Competence, or the lack of it, has long been a problem in the bureaucracy and the public sector. And there are many reasons for it. All have been thoroughly analysed and recognised.
But never before has a political party been so bereft of competence. After nearly nine years in office, the BJP has still not been able to solve the problem it started with: inadequate talent to induct into the government. Its bench strength was so poor that it has been forced to look outside its stable.
The emphasis of the two Modi governments has been on project execution. These have been infrastructure, welfare, defence and foreign policy.
To that end, not finding enough good people within the party, the prime minister has looked outside it. The list of names who have become ministers, for this reason, is quite long.
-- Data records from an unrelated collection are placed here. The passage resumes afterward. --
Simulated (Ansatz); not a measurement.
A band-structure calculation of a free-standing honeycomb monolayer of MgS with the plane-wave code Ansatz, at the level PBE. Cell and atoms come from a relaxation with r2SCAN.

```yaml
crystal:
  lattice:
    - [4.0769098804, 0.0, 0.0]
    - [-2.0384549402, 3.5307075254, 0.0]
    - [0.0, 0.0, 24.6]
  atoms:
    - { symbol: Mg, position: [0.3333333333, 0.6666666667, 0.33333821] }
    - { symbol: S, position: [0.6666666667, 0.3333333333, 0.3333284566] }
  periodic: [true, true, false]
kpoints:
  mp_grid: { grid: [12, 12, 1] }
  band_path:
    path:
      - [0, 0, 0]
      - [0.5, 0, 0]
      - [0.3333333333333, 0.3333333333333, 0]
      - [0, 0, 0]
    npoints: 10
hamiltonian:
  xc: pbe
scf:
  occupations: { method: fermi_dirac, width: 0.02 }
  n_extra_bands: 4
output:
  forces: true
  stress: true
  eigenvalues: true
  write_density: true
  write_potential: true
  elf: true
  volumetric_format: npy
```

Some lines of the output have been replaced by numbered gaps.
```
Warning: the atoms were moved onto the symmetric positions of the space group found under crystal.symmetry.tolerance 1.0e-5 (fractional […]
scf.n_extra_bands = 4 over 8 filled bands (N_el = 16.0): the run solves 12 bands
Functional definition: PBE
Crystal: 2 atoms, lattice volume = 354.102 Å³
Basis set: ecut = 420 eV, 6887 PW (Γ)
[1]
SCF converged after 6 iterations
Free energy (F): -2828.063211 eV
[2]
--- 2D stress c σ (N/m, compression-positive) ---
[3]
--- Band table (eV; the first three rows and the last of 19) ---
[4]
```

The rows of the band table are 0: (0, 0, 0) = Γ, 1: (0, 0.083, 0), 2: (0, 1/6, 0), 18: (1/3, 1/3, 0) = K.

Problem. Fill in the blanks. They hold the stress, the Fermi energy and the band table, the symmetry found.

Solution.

To name a few of the most prominent, we have Hardeep Puri, K Jaishankar, Nirmala Sitharaman, Smriti Irani, Ashwini Vaishnaw, RK Singh and VK Singh. The shortage in the party and the way Mr Modi has filled it has worked.
But perhaps it has also given rise to a wrong set of incentives wherein people in several government services and other state agencies can now hope for a ministerial job or a place in the Rajya Sabha — provided they are useful while in harness. Such jobs were never in play before.
Earlier bureaucrats, judges, military people etc., would look for small loaves and fish provided they would "cooperate" beyond the call of duty and legality. But the rewards were, on the whole, small. Now, however, they can hope to become ministers or at least members of parliament.
Extend this shortage to the states, where the police come in place of the military and where incompetence is endemic; we have a level of "cooperation" that the Constitution never envisaged. Political parties were not meant to hire talent from employees of the state. They were expected to look within.